I am trying to run a proc logistic regression model on around 1.3 million rows. I have been able to reduce the variables to 30.
If I run a all subset model with no interactions it is around 2^30 = 1,073,741,824 runs.
1> Is thier a way to find out how much time will it take?
2> Is their any technique to perform these many runs quicker?
Currently I am using stepwise, backward etc to run the model. Also I have PC SAS 9.2 (TS2M0) X64_ESRV platform
There is a section on computational resources in the reference manual for LOGISTIC.
I think that you are on thin ice with this all-possible-regressions approach. You will get estimates that fit the best for your data, but that are unlikely to be reproducible. With 1.3M observations, you are also likely to find predictors that are statistically significant without having any business value.

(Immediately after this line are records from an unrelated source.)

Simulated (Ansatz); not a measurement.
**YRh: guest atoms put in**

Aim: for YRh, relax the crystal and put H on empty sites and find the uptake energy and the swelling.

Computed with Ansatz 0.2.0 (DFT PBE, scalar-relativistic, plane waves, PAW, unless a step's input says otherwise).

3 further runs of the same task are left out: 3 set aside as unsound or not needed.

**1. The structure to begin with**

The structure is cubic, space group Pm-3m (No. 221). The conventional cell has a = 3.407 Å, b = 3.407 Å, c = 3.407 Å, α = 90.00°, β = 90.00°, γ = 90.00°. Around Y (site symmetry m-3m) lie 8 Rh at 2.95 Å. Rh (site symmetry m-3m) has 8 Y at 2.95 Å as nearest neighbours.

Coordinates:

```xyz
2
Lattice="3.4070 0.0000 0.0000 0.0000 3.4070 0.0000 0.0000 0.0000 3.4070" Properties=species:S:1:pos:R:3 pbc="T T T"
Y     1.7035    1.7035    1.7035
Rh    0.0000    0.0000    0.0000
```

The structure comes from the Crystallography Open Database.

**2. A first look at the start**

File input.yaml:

"I gather that logistics regression will fail to provide good predictive models." <-- that is not what I said at all. A good predictive model may have variables in it that predict well in a statistical sense (e.g. significant p-value), but are not useful for business decision making.
My other comment ("thin ice") referred to the classic problem in statistics of "multiple comparisons". If you do a billion analyses on 1.3 million observations, as you described in your initial post, you are going to get some models that predict well but are wrong in a business sense. It is not a problem with logistic regression, it is a problem with misapplication.